Grill-it-yourself meats spice up Azian

Strict 'house rules' dampen enjoyment of barbecue buffet
2012-03-29T00:00:00Z Grill-it-yourself meats spice up AzianKathleen Allen Kallen@azstarnet.com Arizona Daily Star
March 29, 2012 12:00 am  • 

As children, we were bombarded with dinner rules: No elbows on the table, don't talk with your mouth full, don't throw milk in your sister's face.

The joy of being a grown-up is that you figure the dining rules you have to learn are behind you.

Not at Azian.

The first thing you eye on the menu of the all-you-can-eat sushi and Korean barbecue restaurant are "House Rules" in bold, black letters.

While strict rules are de rigueur with all-you-can-eat sushi deals, most everything at Azian is "all you can eat." Among the rules: $5 for leftover rice or wasted food (Hey, what if you got it, hated it and didn't eat it?); no sharing with non-all-you-can-eat customers ("tasty-pieces" we called them growing up, where sharing was one of the thrills of going out to eat); and no taking home those leftovers, which, it seems, you've had to pay for with that extra $5.

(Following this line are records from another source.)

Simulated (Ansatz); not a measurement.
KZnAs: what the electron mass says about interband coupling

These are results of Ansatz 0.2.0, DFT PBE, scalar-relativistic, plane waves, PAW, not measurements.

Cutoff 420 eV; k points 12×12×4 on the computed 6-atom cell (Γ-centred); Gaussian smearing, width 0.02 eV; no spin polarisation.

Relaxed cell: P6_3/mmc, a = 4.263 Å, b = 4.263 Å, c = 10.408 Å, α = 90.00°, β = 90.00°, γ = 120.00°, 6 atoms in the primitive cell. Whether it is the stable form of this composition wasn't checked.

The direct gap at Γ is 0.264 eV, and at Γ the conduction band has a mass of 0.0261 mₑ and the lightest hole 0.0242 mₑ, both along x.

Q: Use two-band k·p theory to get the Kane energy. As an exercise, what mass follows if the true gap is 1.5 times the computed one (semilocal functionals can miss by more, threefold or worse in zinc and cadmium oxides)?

And this one: You have a time limit of 1 hour, 30 minutes ("If we let people, they would stay all day," we were told). Don't think leisurely dining here.

I understand the reasons behind the rules, but they still seem oppressive.

Azian is in the former home of the Sushi Garden. It opened in December and is owned by Sonny and Jennifer Chu. The family also runs Fusion Wasabi Japanese Sushi & Steak at 250 S. Craycroft Road.

At Azian you cook your own barbecue - though the gracious waitress did walk us through each step, mixed the sauces for us, and explained what we were eating and how it is traditionally eaten. That made us almost forget our offense at the house rules.

Everything except the sushi is buffet style - no off-the-menu ordering here when it comes to the Korean barbecue. That was a bit daunting - so much to choose from. And may creditors help you if you overload.

The buffet is heavily stocked, and it's fun to wander through and figure out what to eat. The meats are marinated. You just have to choose it and cook it at the grill in the center of your table.

You'll find Korean barbecued beef short ribs (more bone and fat than meat) salty with soy and sweet with sugar; thin slices of beef and chicken bulgogi, which had the same kind of salty sweetness as the ribs; succulent pork belly; fresh shrimp; and pork spiced with ginger and chile sauce.

You'll also find a slew of items to dress up your barbeque - kimchi, scallions, fish cakes, fresh garlic, chile paste, sesame oil, bean paste, lettuce, fish cakes, steamed rice - it's a massive buffet.

And mighty tasty, too. The meats, though they often tasted as though they had the same marinade, were tender (easy when meat is sliced thinly) and packed with flavor. If you are adventurous, you can whip up a meal that may make a Korean gourmet gag, but satisfy your longing for richly spiced food.

That buffet is $24.95 a person, and that includes sushi. The all-you-can- eat sushi is $19.95 - though the sushi menu is limited (not all the sushi on the menu is included in the price, and there was a handwritten note under the "rolls" - "one per person").

Some of the more enticing-sounding sushi is an extra cost. For instance, the pesto lobster roll was an extra $10.95, and while it looked lovely, the pesto was indiscernible and the lobster a touch chewy.

The sushi on the all-you-can-eat menu didn't fare much better. It wasn't bad - the ahi and the red snapper were sampled - but it was pretty ho-hum. It was as though the fish had sat around in the freezer too long to keep its flavor.

Azian is pleasant- the sushi bar sparkles, the televisions are big, and the barbecue buffet colorful and enticing. If you want to be able to eye your food to make sure it's done, we recommend sitting in a table in the center of the room - those tables have lights over them.

If we head back to Azian, it'll be for the barbecue, not the sushi.

And when we return, we'll know the rules. But we still won't like them.

Review

• What: Azian, 15 N. Alvernon Way, 777-8311.

• Hours: 11a.m.-2:30 daily, 5-10 p.m. Mondays through Thursdays; 5 to midnight, Fridays through Sundays.

• Noise level: It can get crowded and loud.

• Vegetarian options: Several.

• Gluten-free options: Yes, ask.

• Family call: The kid's menu is all-they can eat - same rules apply, however - for $10.95 to $15.95, depending on whether they take the sushi or barbecue option.

• Reservations: Accepted.

• Price range: Dinner buffet is from $19.95 (sushi only) to $24.95 (sushi and the Korean barbecue buffet).